SERENA Review

When thinking about what to write about a film I typically latch onto a main idea that comes to mind as I watch the movie. With something like Serena though it is hard to pin down because there isn't really anything there for one to think about and so the main idea, by default, becomes the lack of investment in what is going on. Despite the countless attempts by the story to keep throwing curve balls in an exhaustive manner intended to make me care there was simply nothing to dig into here. In many ways, I'm still sitting here wondering what exactly I watched as I type this and try to formulate a response to a film I'm not quite sure I understood the purpose of. What was it trying to say? Was there something I missed or were its intentions to purely demonstrate melodrama for the sake of entertainment? I may never key into what exactly director Susanne Bier's long delayed project wanted to be because I likely won't ever sit down to take it in again, but if there is anything to be said for the effort it is that I can see how this felt like a good idea. A winning formula, if you will. Grab two of the biggest movie stars on the planet right now (though at the time this was made they could easily be labeled up and comers), stick them in a period piece where they can flaunt their dramatic acting chops and lift the story from a well-received 2008 novel by Ron Rash in hopes that something of an Awards contender emerges. Unfortunately, that is not what we have on our hands here, but instead Serena is simply a middle of the road movie that features solid performances from its two leads and an eclectic host of supporting players with some lush photography and naturally gorgeous locations, but never matches its aesthetic in theme or story as it devolves into one trite situation after the next. These situations are intended to up the shock factor and the audiences emotional response and investment, but rather feel forced into a film that was never really all that interesting in the first place.

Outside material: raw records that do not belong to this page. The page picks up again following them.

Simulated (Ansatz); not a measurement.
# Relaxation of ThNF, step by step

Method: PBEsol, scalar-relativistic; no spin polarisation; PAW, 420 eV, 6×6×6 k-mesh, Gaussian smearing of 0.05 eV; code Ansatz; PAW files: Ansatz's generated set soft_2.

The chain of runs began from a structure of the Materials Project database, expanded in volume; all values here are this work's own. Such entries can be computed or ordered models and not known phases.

It is 1929, in the months we assume are leading up to the official start of the great depression, and timberman George Pemberton (Bradley Cooper) is intent on keeping his business afloat and his lifestyle intact. Along with his best friend and business partner, Buchanan (David Dencik), the two have built something of an empire in the North Carolina hills. In fact, ole Mr. Pemberton has been so dedicated to living at the camp where the work needs to be done that he has already fathered an illegitimate child by Rachel (Ana Ularu). The atmosphere begins to shift when in something of a whirlwind weekend Pemberton meets and proposes marriage to the mysterious Serena (Jennifer Lawrence). It is this titular character that brings a new layer of tension to everything that was previously on smooth sails at the heart of Pemberton's business. Serena, from a timber family herself and the only surviving member of a tragic house fire, invests every penny she has in her husbands company allowing her to not only be his partner in life, but in business as well. Serena expects nothing less than any man in power is granted. She is equal and she makes her worth known by developing methods of doing away with a rattlesnake problem and even saving the life of trusted Pemberton advisor Mr. Galloway (Rhys Ifans). There is also the question of a park taking over the site of Pemberton's camp that is championed by town sheriff (Toby Jones) and his investigation into what might be some unlawful dealings by Pemberton in order to keep his business afloat, but the heart of the plot comes when Rachel re-enters the picture with her son, George's child, and Serena can't handle the inherent care her husband might feel for the boy. This brings the focus back to the relationship between George and Serena, which should be the main focus of the film, but it is never established or developed well enough to make the third act leave as much of an impact as it should.

George Pemberton (Bradley Cooper) shows his new wife, Serena (Jennifer Lawrence), her new house.
While we are expected to believe Cooper's George falls for Lawrence's Serena upon first sight and essentially becomes willing to do whatever it takes to make her his own and keep her happy we are never really privy to what makes the relationship tick other than a few awkwardly edited scenes of intimacy that make it seem as if they're both just in it for the quality of the pleasure provided. I understand that Serena feels both like a kindred spirit to George and something of a wounded bird for him to nurse back to health, but the more the layers of Serena's power-hungry mentality are revealed and the more her obsession rather than love for him grows the film should dive just as deep into this relationship with them. Instead, it keeps things broad, dealing with the specific plot points to move the story along to its necessary conclusion, but damn if Bier might have allowed these two actors to dig into the psychology of their relationship and lay it all out on the line for us. Then, at that point, is when you might have had something audience members would be truly willing to invest their time and emotions in. Instead, Serena ends up feeling more like the step-sister of a Nicholas Sparks adaptation in that the twists keep on coming, but the weight of the scenarios is lighter than a feather. There honestly isn't much more to be said for the film as it certainly promises a lot, but is ultimately unable to deliver on the expectations set by all of the talent involved. I also realize it isn't my place to necessarily make suggestions on what a movie should be, but to discuss what it is and take it as such. Still, in thinking of what to bring to the table in terms of Serena what it is and what it so easily could have been feel so close that the realization of its shortcomings are all the more disappointing.